My name is Steve Wollett, and I am running for Congress.
One of the persistent problems in government, including our own, is not a lack of ideas, values, or ambition. It is the absence of a clear, shared framework that allows legislators to write laws that can actually be implemented, interpreted, and defended once they leave the chamber and collide with reality.
Too often, legislation is drafted in a way that assumes understanding instead of requiring it. Laws are passed that express intent but fail to define responsibility, authority, enforcement, or standards of success. When those laws reach administrators, or worse, the courts, they require reconstruction before they can be applied. At that point, the law no longer belongs to the legislature. It belongs to whoever is forced to guess what it was supposed to mean.
That is not a failure of intelligence or integrity. It is a failure of structure.
As part of my campaign, I have created a reference document that establishes a clear, neutral framework for how legislation should be written. Its purpose is straightforward. It provides existing and future congressmen with a practical method for drafting laws that are internally coherent, operationally implementable, and legible to the courts without reliance on implication or interpretive improvisation.
The document can be read here:
This framework does not tell legislators what policies to pursue. It tells them how to pursue any policy responsibly. It requires that problems be clearly defined, that authority be explicitly assigned, that enforcement mechanisms exist where obligations are created, and that courts be given text they can interpret without having to invent intent after the fact.
Courts should not be in the business of guessing what lawmakers meant. Legislators should be in the business of writing laws that do not require guesswork.

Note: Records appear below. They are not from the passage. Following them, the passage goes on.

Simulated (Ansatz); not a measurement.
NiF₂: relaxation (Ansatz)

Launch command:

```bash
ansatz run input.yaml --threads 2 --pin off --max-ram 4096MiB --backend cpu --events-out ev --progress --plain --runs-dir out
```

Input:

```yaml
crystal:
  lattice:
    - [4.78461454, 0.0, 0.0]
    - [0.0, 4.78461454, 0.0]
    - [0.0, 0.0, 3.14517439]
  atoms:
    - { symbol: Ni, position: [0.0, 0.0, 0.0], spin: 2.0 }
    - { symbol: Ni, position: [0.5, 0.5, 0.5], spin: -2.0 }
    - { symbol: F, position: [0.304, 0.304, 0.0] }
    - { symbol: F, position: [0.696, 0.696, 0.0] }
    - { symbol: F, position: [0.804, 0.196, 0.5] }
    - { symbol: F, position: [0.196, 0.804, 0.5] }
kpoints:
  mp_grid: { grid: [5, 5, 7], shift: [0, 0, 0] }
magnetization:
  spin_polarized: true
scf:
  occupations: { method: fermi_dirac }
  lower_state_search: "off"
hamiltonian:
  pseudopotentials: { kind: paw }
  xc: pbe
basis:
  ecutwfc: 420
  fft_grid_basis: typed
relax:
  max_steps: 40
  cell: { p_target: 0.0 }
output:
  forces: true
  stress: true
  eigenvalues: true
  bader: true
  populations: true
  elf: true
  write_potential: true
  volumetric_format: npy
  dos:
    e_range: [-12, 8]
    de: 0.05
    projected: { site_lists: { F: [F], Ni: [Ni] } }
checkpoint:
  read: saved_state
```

A functioning government depends on laws that survive administration, adjudication, and time. Without a shared drafting framework, even well meaning legislation becomes vulnerable to challenge, misapplication, or quiet noncompliance. With one, disagreement stays where it belongs, in politics, not in interpretation.
This document is not exciting. That is deliberate. Governments do not fail because they lacked passion. They fail because they confused aspiration with instruction. Clear frameworks are how you prevent that confusion from becoming systemic.
I am putting this forward publicly because building state capacity starts before a vote is cast. It starts with the tools legislators use to write the law itself.